Published on: 12/08/2025
This news was posted by Oregon Today News
Description
Oregon child welfare officials have spent more than $57 million housing hundreds of children in foster care in hotels since 2018, the year they agreed to end the practice in a legal settlement.
For years, the state has struggled to find a place for its most vulnerable children. Children placed in foster care have been sent out-of-state. They’ve been put in unlicensed short-term rentals.
Last legislative session, lawmakers decided they couldn’t solve the issue at home so they needed the ability to send kids to facilities out-of-state once again. That fizzled. And there have been many, many lawsuits.
The state’s latest approach to avoid hoteling is to pay providers to buy or build homes that can house one or two children throughout the state. It’s a potentially costly plan, but its advocates say it may help provide more stability for Oregon’s foster kids.
“This is a new model that will support one child or young adult at a time within licensed settings by trained staff,” Jake Sunderland, a spokesman for the state’s child welfare system wrote in an email.

The first two contracts the state has signed have what one state lawmaker, Sen. Lisa Reynolds, D-Portland, called “eyebrow raising” startup costs. The first would pay up to $843,200 for Youth Unlimited, Inc., to purchase a home, lease a vehicle, hire personnel and for supplies.
The other contract, to Vineyard Family, Inc., is a one-time payment of $81,500 to build an additional dwelling unit to house a child. The company’s total contract allows up to $535,313 in spending, which would cover personnel and supplies.
The two providers must serve kids in the child-welfare system for a minimum of 10 years or repay the startup costs. Although the costs are high and the number of children they serve are low, Oregon noted in its proposal, the costs are equivalent to about five months of housing two children or young adults in a hotel.
Oregon is placing foster children in unlicensed short-term rental homes and paying millions to do so
April Johnson, who is the CEO of Youth Unlimited, said the program will help some of the kids who simply have no place else to go.
“This is what we need for some kids,” Johnson said. “When kids end up not making it in a placement and they are in a hotel, they aren’t eating good food, going to school, they aren’t regulated.”

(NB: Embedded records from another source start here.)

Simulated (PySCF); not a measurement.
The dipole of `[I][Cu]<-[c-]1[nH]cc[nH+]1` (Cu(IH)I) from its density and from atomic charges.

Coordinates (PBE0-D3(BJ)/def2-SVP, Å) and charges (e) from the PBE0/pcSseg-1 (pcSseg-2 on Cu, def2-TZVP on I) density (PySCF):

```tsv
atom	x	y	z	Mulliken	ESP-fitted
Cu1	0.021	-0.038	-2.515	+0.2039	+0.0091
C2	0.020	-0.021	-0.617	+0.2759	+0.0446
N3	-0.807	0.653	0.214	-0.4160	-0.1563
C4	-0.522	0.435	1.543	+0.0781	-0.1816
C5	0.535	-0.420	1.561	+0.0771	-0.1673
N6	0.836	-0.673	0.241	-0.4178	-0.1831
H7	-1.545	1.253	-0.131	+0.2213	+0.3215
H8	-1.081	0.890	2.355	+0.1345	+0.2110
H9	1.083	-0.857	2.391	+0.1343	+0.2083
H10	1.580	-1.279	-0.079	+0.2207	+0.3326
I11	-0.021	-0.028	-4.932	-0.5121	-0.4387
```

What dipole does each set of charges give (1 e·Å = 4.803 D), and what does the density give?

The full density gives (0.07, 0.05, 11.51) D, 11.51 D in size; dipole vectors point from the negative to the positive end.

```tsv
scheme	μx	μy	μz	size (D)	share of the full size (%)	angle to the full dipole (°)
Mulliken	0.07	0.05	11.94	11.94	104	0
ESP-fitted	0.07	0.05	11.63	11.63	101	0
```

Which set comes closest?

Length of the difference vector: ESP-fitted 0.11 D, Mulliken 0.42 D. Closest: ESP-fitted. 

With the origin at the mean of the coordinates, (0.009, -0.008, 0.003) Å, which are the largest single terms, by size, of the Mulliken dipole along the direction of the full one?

In the homes they can stay up to 90 days, she said. Once there, they will have licensed, specialized care.
“It’s hard to keep a complicated kid in a permanent space … we have kids blowing out of care," Johnson said. “The kids need holistic support and qualified people to support them, not just any random person. We just don’t have enough homes and everybody is working on it and everybody is trying at every move. We are all doing whatever we can.”
Chad Vineyard, who lives in Ontario, Oregon, received the other contract and is building a 900-square-foot additional dwelling unit on a property he owns. He runs a 24-hour care facility already on the property for individuals with developmental and intellectual disabilities.
Vineyard said he believes this venture will best serve the kids by allowing them to live in a more “family-like setting” with mental health support, compared to eating junk food and playing video games in a hotel all day.
“We’re excited to partner with (child welfare) and do our part to try and stabilize these kids in crisis without homes,” Vineyard said.
Oregon governor testifies for controversial bill focusing on foster kids
Sen. Sara Gelser Blouin, D-Corvallis, who has long been a watchdog over the state’s foster care program, said the latest idea seems likely to benefit some children.
“But if you need 20 of those or seven of those, it can’t be $1 million a pop,” she said. “Does this move the needle on stability for kids in the long run? It’s an expensive solution that will benefit a couple of kids, but I don’t know how it solves the whole problem.”
Gelser Blouin is in the process of creating a formal work group that would look holistically at why Oregon continually fails to find appropriate placements for kids with complicated needs.
“I think it’s a point of unity that nobody wants to do temporary lodging and yet this has been a challenge for a decade for us,” Gelser Blouin said.
Last month, the state’s Department of Human Services, which oversees the child welfare system and program, got a new leader. Fariborz Pakseresht, the long-time director, retired in October. The state Senate recently confirmed Liesl Wendt to lead the agency.
DHS is one of the state’s largest agencies and has been scrutinized in recent years for failing to care for some of Oregon’s most at-risk residents.
The agency’s current budget includes $7.5 billion in general fund dollars and more than 11,300 positions.